But where do the socks go

Teaching your kids to do laundry

Teaching your kids to do laundry

There are two laundry mysteries that plague most people – one, where do those missing socks go, and two, how do bed sheets get so knotted and tangled? This summer if you’re tackling the task of teaching your kids to do laundry you might also be questioning how they managed to shrink everyone’s clothes or dye them an interesting shade. 

Teaching kids to do laundry can be quite the chore, especially when just trying to get them to put their laundry in the hamper or to put it away after it is clean can require asking multiple times. It’s a life skill that is important to learn though and starting early can help kids learn to do laundry the right way so when they’re living on their own, they are preserving their clothes and linens and aren’t spending extra money on high water or energy bills.

READ MORE: 10 house cleaning games for kids

Some of the basic tips and tricks kids need to learn about doing laundry include:

Learning to read labels. Some of the laundry lore that has been passed down from generation to generation is not necessarily correct. For example, some people have been taught by parents and grandparents that bed sheets should be washed on hot. If you check the label of most sheets however, they often say to wash on a delicate cold cycle. Create flash cards or find a laundry symbol chart online, print and post it in the laundry room to help kids learn what the different symbols on labels mean.

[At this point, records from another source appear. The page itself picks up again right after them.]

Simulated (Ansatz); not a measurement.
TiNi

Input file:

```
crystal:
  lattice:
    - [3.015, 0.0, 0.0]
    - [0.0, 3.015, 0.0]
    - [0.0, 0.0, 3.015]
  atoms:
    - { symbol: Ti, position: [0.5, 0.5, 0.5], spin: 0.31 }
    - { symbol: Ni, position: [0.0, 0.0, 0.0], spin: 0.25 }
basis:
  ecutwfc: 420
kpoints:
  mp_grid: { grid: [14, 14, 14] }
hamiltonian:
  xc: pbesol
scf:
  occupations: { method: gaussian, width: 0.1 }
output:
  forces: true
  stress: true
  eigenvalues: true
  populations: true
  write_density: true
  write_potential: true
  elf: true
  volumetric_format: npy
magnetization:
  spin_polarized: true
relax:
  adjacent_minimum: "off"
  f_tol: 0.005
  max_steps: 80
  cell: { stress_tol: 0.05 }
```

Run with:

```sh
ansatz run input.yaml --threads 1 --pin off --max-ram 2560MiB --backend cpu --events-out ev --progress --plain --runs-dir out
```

Understanding laundry cycles. Every washing machine and dryer has different pre-sets and buttons that have different heat settings, spin cycles, and timer settings associated with them. Show kids how turning dials on the washing machine and dryer to different settings changes what lights are lit on the machine indicating temperatures, speeds, and times. Explain that even though some settings like bedding exist, they may not be the right setting for the item being washed or dried, and that this is why it’s important to always read the label and set washer and dryer cycles accordingly.

Measuring soaps and other additives. All too often people think adding extra soap to the washing machine will result in cleaner clothes. But the opposite is true. It’s important to explain to kids that washing larger mixed loads is ideal so that there is enough laundry in the washing machine for the amount of soap being used. Excessive amounts of soap can leave a residue on clothes, sheets and towels which can make dirt and oil stick to them instead of cleaning them. Washing larger mixed loads also has the added benefit of saving water and energy.

Extend the lifespan of clothes, sheets and towels. Washing on cold and drying on low heat can help prevent clothes from shrinking. Lower heat is less harsh on fabrics and can also help sheets and towels last longer too. Most laundry detergents are formulated to work just as effectively in cold water as warm or hot. And, drying on low for longer can actually use less energy than drying on hot for a short period of time.

Other tips and tricks. Once kids have tackled laundry basics, it’s time to start learning about stains, ways to prevent wrinkles and other hacks that can make doing laundry easier. Find a stain chart online, print and hang it next to the laundry symbol chart so kids know what product to use on what type of stain for the best results. Teach kids to put small items that easily get lost inside a mesh laundry bag, so no one must hunt for missing socks again. Introduce tools like wool laundry balls and Wad-Free for Bed Sheets to help save time and solve problems like tangled bed sheets that wad up and take multiple dryer cycles to fully dry.